STL

Parts of the Standard Template Library (STL), in particular its container types, are the de facto equivalent of Python’s builtin types. STL is written in C++ and Python bindings of it are fully functional as-is, but are much more useful when pluggable into idiomatic expressions where Python builtin containers are expected (e.g. in list contractions).

There are two extremes to achieve such drop-in behavior: copy into Python builtins, so that the Python-side always deals with true Python objects; or adjust the C++ interfaces to be the same as their Python equivalents. Neither is very satisfactory: the former is not because of the existence of global/static variables and return-by-reference. If only a copy is available, then expected modifications do not propagate. Copying is also either slow (when copying every time) or memory intensive (if the results are cached). Filling out the interfaces may look more appealing, but all operations then involve C++ function calls, which can be slower than the Python equivalents, and C++-style error handling.

Given that neither choice will satisfy all cases, cppyy aims to maximize functionality and minimum surprises based on common use. Thus, for example, std::vector grows a pythonistic __len__ method, but does not lose its C++ size method. Passing a Python container through a const reference to a std::vector will trigger automatic conversion, but such an attempt through a non-const reference will fail since a non-temporary C++ object is required [1] to return any updates/changes.

std::string is almost always converted to Python’s str on function returns (the exception is return-by-reference when assigning), but not when its direct use is more likely such as in the case of (global) variables or when iterating over a std::vector<std::string>.

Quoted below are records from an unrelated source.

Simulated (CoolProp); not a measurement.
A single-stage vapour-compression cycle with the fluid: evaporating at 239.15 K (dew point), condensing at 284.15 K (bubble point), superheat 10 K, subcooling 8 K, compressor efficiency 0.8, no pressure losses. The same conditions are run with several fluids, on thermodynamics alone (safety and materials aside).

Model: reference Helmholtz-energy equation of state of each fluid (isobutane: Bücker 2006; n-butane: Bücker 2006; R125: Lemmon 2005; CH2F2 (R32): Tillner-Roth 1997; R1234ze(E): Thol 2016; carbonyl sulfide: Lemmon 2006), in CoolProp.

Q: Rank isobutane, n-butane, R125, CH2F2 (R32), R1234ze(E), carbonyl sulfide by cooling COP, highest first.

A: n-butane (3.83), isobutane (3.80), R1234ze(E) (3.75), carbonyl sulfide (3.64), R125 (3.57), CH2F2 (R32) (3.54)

The rest of this section shows examples of how STL containers can be used in a natural, pythonistic, way.

vector

A std::vector is the most commonly used C++ container type because it is more efficient and performant than specialized types such as list and map, unless the number of elements gets very large. Python has several similar types, from the builtin tuple and list, the array from builtin module array, to “as-good-as-builtin” numpy.ndarray. A vector is more like the latter two in that it can contain only one type, but more like the former two in that it can contain objects. In practice, it can interplay well with all these containers, but e.g. efficiency and performance can differ significantly.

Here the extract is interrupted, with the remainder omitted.